Death scene photos posted on the web did not subject coroner to liability

Werner v. County of Northampton, 2009 WL 3471188 (3rd Cir. October 29, 2009) (Not selected for official publication).

Plaintiff’s son died in the family home. No one seems to know for sure whether it was an accident or suicide. Even Plaintiff gave conflicting statements to the court — in his complaint he said it was not suicide, but in a later-filed brief he said it was.

Do not cross this line and I mean it.

In any event, on the day the son died, the coroner came to the house to take pictures. Somehow the coroner’s son got a hold of the photos and posted them on the web with a caption “There is no better way to kill yourself.”

Plaintiff sued the coroner under 28 U.S.C. 1983 which, among other things, gives citizens a cause of action when their rights are violated by someone acting under the law. Plaintiff claimed the coroner committed a due process violation of Plaintiff’s liberty interests in his reputation by allowing the photos to be posted.

To succeed on his liberty interest claim, Plaintiff was required to satisfy the “stigma plus” test. The district court dismissed the complaint, finding Plaintiff’s allegations did not meet this standard.

A statement that is “stigmatizing” under this test must be (1) made publicly, and (2) false. In this cause, the court found that the death scene photos were the relevant statement. But there were no allegations in the complaint that the photos themselves were “false.” (What the court was probably saying here is that the photos had not been Photoshopped or otherwise changed in a way to make them not accurately portray the scene.)

The court made a fine distinction in the process of dismissing the case. In response to the motion to dismiss, Plaintiff argued that the thrust of his argument was that the website falsely suggested his son committed suicide. But the court found otherwise, carefully looking at the allegations of the complaint which, for example, said that the photos “fueled the false impression that the Plaintiff’s son committed suicide.”

There were no allegations that the photos themselves were the false statements. But what about the caption, “[t]here is no better way to kill yourself,” you ask? Though the opinion does not address this point, one is left to conclude that that language could not be attributed to the defendant coroner, since it was his son that posted the photos, and not himself.

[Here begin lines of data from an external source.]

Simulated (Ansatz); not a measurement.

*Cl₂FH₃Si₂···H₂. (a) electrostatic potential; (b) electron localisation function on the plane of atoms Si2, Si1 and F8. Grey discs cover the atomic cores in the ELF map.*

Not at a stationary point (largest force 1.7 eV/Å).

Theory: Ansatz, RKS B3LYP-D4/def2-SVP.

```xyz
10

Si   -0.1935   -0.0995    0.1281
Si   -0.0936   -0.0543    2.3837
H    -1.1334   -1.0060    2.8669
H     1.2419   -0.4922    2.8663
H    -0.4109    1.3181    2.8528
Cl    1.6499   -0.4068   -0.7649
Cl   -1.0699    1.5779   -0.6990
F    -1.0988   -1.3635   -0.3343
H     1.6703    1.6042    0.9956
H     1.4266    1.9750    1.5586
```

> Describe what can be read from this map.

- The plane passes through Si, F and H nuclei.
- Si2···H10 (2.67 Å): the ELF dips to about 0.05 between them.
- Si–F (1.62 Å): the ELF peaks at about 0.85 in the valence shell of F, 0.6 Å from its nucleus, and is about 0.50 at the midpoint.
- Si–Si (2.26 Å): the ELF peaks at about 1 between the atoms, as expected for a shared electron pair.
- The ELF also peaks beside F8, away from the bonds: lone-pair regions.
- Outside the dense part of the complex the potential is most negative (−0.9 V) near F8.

Photo courtesy Flickr user Fabio Beretta under this Creative Commons license.

3 Comments

  1. Joe
    November 10, 2009

    What was that coroner’s son thinking? Is he insane or simply stupid? How utterly inconsiderate and disrespectful to post photos of something so tragic online.

  2. Fred
    November 19, 2009

    How can the father not be held responsible of his son’s actions? Over here in Switzerland he’d probably be liable both for letting the son gain access to the images and as the head of the family.

  3. Chris
    November 20, 2009

    “In this cause, the court found that the death scene photos were the relevant statement.”

    I think you meant in this _case_.